From   Amy Dunbar <[email protected]>
To   "[email protected]" <[email protected]>
Subject   RE: RE: st: Robust Standard Errors in Paneldatasets
Date   Thu, 28 Oct 2010 01:37:39 +0000

Thank you for telling me about the book, Stas!  I just downloaded it to my kindle and browsed through it.  The mathematical notation reads just fine in the kindle.  I wish Cameron and Trivedi's book was available electronically.  That book is tough to haul around.  

http://www.amazon.com/Mostly-Harmless-Econometrics-Empiricists-ebook/dp/B00286CX4U/ref=tmm_kin_title_0?ie=UTF8&m=AG56TWVU5XWC2&qid=1288226871&sr=1-1


-----Original Message-----
From: [email protected] [mailto:[email protected]] On Behalf Of Stas Kolenikov
Sent: Wednesday, October 27, 2010 8:44 PM
To: [email protected]
Subject: Re: RE: st: Robust Standard Errors in Paneldatasets

On Wed, Oct 27, 2010 at 8:30 PM, Amy Dunbar <[email protected]> wrote:
> Don't worry - it's not an econometrics class!  ;-)  My students replicate papers, and we work hard at trying to understand the intuition behind the econometrics, so your post was really helpful.

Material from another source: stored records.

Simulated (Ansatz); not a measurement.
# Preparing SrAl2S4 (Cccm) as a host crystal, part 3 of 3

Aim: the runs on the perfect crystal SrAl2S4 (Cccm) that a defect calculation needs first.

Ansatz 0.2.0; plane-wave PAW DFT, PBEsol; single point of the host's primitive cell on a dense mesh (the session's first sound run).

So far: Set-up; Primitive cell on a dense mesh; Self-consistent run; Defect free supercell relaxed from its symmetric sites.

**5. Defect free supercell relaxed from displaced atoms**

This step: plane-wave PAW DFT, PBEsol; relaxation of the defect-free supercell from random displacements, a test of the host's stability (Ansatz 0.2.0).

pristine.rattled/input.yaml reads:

I am going through Angrist and Pischke's "Mostly Harmless Econometrics", and that's a great book in terms of how things are explained at the fine edge between non-technical and inaccurate. That is, what they say is still correct, to the current accumulated knowledge of econometrics, at the level they adapt in that book; and this level is very student-friendly -- for instance, they avoid matrix notation unless absolutely necessary. For some of the things they say, an econometrician who publishes regularly in Econometrica can find some wicked counterexamples, but these would involve technicalities and/or qualifications way above even the standard graduate econometrics sequence.

As Kit highlighted, published papers do contain errors, unfortunately.
Some papers that seem OK first turn out to be not so OK later -- and Angrist is an not-so-fortunate author of the paper that drew attention of econometricians to weak instruments, and eventually led to the development of this new subfield of econometric theory.